As shown in FIGS. 2-6, the hang-off assembly 200 includes a housing 210 with a passage 220 through the housing 210 and an open section 212 allowing access to the entire length of the passage 220 through the side of the housing 210 from the outside. As shown, the housing 210 is mountable to a support structure 211 that may be mounted anywhere on the rig 126 appropriate for supporting the riser sting 122. The housing 210 also includes an optional cover 214 shown as transparent in the figures. The cover 214 protects the housing and the other components described below.

The assembly 200 also includes a gate member 260 movable relative to the housing 210 from an open position shown in FIGS. 2-4 to a closed position shown in FIGS. 5 and 6. The gate member 260 prevents access to the passage 220 through the open section 212 when in the closed position. Preferably, the housing 210, the passage 220, and the gate member 260 are curved and the gate member 260 rotates between the open and the closed positions. However, the housing 210 and the gate member 260 can be any suitable configuration, such as a sliding gate. The assembly 200 further includes an alignment member 230 for accepting the riser string 122 as described below. As shown, the alignment member 230 is connected to the gate member 260 using fasteners such as bolts. Alternatively, the alignment member 230 and the gate member 260 may not be connected to each other. The alignment member 230 may also be integral with the housing 210 or the gate member 260.

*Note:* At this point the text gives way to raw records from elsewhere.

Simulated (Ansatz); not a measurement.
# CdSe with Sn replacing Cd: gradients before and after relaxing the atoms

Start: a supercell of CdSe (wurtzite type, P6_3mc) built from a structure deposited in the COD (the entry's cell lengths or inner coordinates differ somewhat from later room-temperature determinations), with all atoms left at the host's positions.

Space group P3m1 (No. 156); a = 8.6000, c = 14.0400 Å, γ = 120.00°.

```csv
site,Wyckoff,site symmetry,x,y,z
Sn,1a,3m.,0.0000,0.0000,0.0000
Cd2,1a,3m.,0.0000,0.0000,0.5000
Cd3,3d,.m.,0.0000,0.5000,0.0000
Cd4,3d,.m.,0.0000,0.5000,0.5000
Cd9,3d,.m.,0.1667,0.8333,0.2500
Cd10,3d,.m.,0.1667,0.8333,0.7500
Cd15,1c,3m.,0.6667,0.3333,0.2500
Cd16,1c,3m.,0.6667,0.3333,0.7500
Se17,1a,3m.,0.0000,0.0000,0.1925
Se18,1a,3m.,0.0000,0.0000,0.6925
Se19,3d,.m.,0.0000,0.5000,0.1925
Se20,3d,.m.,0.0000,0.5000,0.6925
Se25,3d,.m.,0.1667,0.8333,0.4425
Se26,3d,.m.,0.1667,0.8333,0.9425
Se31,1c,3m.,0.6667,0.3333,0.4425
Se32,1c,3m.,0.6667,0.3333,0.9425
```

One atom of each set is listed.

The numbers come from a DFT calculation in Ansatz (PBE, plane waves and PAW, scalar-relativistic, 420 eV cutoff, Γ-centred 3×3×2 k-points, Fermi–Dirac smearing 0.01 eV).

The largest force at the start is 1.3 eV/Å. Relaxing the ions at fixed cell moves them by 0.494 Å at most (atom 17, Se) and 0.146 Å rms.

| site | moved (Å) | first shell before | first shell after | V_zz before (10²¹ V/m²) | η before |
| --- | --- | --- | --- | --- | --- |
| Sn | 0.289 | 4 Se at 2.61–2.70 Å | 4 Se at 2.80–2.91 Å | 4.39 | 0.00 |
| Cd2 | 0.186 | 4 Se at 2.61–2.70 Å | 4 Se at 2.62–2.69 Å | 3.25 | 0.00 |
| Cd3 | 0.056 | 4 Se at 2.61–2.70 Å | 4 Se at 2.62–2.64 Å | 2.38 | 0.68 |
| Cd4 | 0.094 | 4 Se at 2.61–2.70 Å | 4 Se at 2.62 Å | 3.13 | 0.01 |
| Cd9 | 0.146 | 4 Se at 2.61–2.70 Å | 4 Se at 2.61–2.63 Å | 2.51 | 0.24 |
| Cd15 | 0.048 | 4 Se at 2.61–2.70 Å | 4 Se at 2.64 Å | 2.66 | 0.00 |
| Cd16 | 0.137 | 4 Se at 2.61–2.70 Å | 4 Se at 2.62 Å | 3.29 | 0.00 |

The assembly 200 also includes a motor 240 that moves the gate member 260 between the open and closed positions. In some embodiments, the motor 240 is a hydraulic drive motor. In some embodiments, the motor 240 is an electric drive motor. As shown, the motor 240 includes a gear that engages an exterior gear profile 262 on the gate member 260. The motor 240 turns the motor gear to apply force to the exterior gear profile. This force moves the gate member 260 and the alignment member 230 between the closed and open positions. Alternatively, the motor 240 may engage a gear profile on the alignment member 230. Also alternatively, the alignment member 230 need not move with the gate member 260.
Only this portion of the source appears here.